Hollywood ultra-violence and dead bodies galore came to Croydon Clocktower last week when the EXIT theatre group presented the black comedy Popcorn.

Written by Ben Elton, it swipes liberally from Oliver Stone's Natural Born Killers and pulls no punches in mirroring the movie's body-count. Wayne and Scout are lovers and spree killers on the run. They collide with Tarantino-esque director, Bruce Delamitri, fresh back from the Oscars after picking up an award for his own intensely violent film.

The play is full of unpleasant characters and shifts the audience's empathy around looking for a focus. Elton uses this ambiguity to create some sympathy for the killers who, in their defence, are nasty because they are insane, unlike everyone else who are all drowning in vanity and self-obsession.
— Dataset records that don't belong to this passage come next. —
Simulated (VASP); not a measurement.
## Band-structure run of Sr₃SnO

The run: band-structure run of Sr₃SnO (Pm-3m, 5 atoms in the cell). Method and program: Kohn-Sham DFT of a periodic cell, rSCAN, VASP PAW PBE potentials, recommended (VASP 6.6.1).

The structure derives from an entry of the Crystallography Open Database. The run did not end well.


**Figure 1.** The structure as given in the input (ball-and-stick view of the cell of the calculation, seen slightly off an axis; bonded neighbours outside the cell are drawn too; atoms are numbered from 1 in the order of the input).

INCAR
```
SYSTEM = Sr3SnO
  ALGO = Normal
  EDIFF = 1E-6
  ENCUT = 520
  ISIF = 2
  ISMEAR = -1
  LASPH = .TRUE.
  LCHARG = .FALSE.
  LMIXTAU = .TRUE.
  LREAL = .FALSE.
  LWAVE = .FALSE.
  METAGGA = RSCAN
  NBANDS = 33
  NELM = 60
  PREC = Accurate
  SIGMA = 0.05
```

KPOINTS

The play is at its most intriguing at the climax when issues of the public's ghoulish complicity in encouraging the morally repulsive acts films like Reservoir Dogs depict get an entertaining analysis.

Who is responsible for the increase in violence in society? Is it the cinema that depicts it or is that merely a reflection of the changes already present in society? Or is the lack of a single source to the problem merely an excuse for all parties involved to deny any responsibility?

The material is bursting with Ben Elton's own-brand high-speed dialogue which is a challenge to get across effectively although the players give it a game go. EXIT are a collective of volunteers with a variety of dramatic experience and they all acquit themselves with terrific enthusiasm. This was particularly true of Mark Vinson who was very natural as the smart, psychopathic, white trash Wayne and Teresa Bonanno as his devoted but deranged lover Scout.

There were a few confused cues and some lines were delivered with scant attention to comedic value but by and large the jokes worked and everyone seemed to encourage each other's performances and enjoy themselves.

On this evidence EXIT deserve credit as a good way to get involved with drama for those interested in trying the stage.